Will the Democrats in the USA deliver on promises of change?

After seven years of George Bush, virtually the entire US population has deemed the Bush regime a catastrophic failure. Leading up to the presidential elections in November 2008, Democrats and Republicans have been distancing themselves from the unpopular president. The Democratic Party has best harnessed the frustration of the American people, lining up an almost sure electoral victory for either Hillary Clinton or Barack Obama.

The two candidates

The two main Democratic candidates, Clinton and Obama, have been running almost identical populist, anti-war campaigns that make many promises to the working class. Many voters have already forgotten the legacy of the last Democratic, President Bill Clinton, with his cuts to welfare, his strong support for NAFTA which ruined thousands of American livelihoods, and his failure to press for a universal health care system.

The legacy of the younger Bush presidency will be of the failure of the imperialist Iraq war, the financial sector crisis which could lead to an economic recession, and the desire for “change” that presents itself in the Democratic primaries. Bu these problems will not end when Hillary or Barack becomes president.

On the surface, the two presidential candidates provide some vague hope to “unify” the ruling and working classes. To a society supposedly built on “equality” and “the middle class”, the ascendance of a Black man and a woman to the foreground of presidential hopefuls satisfies millions of Americans without a class conciousness. Progressives of all ages have lined up behind the these ruling class politicians. Especially for a new generation of youths who have turned to the Democratic Party for answers, their hopes remain tied to bourgeois politicians who don’t want the fundamental change that is needed.

Much of the media coverage during the last few months has dealt with the minute policy differences between Obama and Clinton. Obama uses Clinton’s support for the invasion of Iraq in 2002 to hurt Clinton’s credibility, while Obama’s “lack of experience” in bourgeois politics has been attacked. This lack of debate has not served the American populace; rather it has worked to obscure their right-wing policy records and their failure as senators to build up a serious opposition Bush. The biggest firms in Wall Street have hedged their bets and support the Clinton and Obama campaigns, knowing that once one of these candidates wins in November they will yet again have an open door into the White House.

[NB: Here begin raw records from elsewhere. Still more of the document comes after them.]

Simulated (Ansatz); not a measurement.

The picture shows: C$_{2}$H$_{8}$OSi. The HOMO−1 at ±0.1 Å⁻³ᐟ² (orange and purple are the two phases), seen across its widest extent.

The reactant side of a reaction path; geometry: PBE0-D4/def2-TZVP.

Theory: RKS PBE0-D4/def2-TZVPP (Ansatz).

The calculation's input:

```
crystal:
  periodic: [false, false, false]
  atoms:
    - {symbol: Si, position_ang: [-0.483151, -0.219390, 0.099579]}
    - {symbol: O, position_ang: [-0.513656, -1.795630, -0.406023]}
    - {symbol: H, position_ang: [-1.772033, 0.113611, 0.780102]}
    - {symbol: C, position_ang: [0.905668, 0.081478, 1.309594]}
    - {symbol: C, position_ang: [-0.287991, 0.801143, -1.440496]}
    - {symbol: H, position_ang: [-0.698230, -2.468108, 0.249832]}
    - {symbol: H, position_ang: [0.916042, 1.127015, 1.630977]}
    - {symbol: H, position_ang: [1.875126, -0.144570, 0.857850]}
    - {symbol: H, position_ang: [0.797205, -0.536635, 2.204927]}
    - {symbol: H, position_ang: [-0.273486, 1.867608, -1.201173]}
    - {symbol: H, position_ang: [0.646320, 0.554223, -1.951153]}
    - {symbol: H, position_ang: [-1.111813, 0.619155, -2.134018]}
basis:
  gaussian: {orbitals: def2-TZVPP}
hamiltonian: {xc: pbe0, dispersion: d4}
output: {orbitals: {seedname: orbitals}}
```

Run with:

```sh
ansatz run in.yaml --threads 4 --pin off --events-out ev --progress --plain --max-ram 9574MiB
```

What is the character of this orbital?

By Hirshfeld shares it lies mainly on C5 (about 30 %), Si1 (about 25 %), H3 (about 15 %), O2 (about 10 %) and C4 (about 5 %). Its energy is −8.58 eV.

Barack Obama keeps inching towards victory, mostly because his stump speeches electrify the youth and workers. By appealing to patriotism and unity, his campaign has convinced many people of the possibility of reconciling the interests of the workers and the elite in America. His appeal as a Black President who downplays racism serves to pacify antiracist.. Nonetheless, African-American households in the United States still earn only 62% as much as white households, and Black people are more than three times as likely be impoverished.

The other candidates

The reason that a Democratic president won’t change much is that America’s democracy doesn’t serve the interests of the people but rather of large corporations like Halliburton or Goldman Sachs.

Republican presidential candidate John McCain will likely win his Party’s nomination. At the age of 72, McCain continues the same xenophobic conservatism that President Bush heralds – it wouldn’t bother him if the occupation of Iraq lasts “ten thousand years”. His campaign for president has little chance of victory, especially if the “Obamania” continues to sweep the US.

Consumer advocate Ralph Nader recently announced his fourth bid for the presidency, hoping to find support with millions of those disillusioned by American capitalist democracy. Unfortunately, Nader is yet another bourgeois candidate who doesn’t represent the working class. In trying to promote a fairer version of capitalism, Nader denies its fundamental flaws and goes so far as to attack immigrant workers as part of the problem.

The perspective

In a society where two capitalist parties control policy, the idea of “a lesser of two evils” pervades the entire campaign. The failure to withdraw from the failed imperialist war in Iraq, a possible economic recession, and the downfall of American hegemony in the world gives millions of Americans the feeling that they are not represented by the bourgeois political system.

The trade union bureaucracy continues to pump millions of dollars from workers’ paychecks into the Democrats’ campaigns, only to see this party betray the interests of the working class. Rather than wasting money on pro-business Democrats, workers need to mobilize their own political voice. The Democrats’ promises to Big Business will be evident in the case of their victory: the Iraq War will not end rapidly, and millions will remain without health care.

Workers and progressives need to encourage the struggle for an independent working class party committed to a socialist and internationalist future in order to end to the stronghold of Wall Street over the United States of America.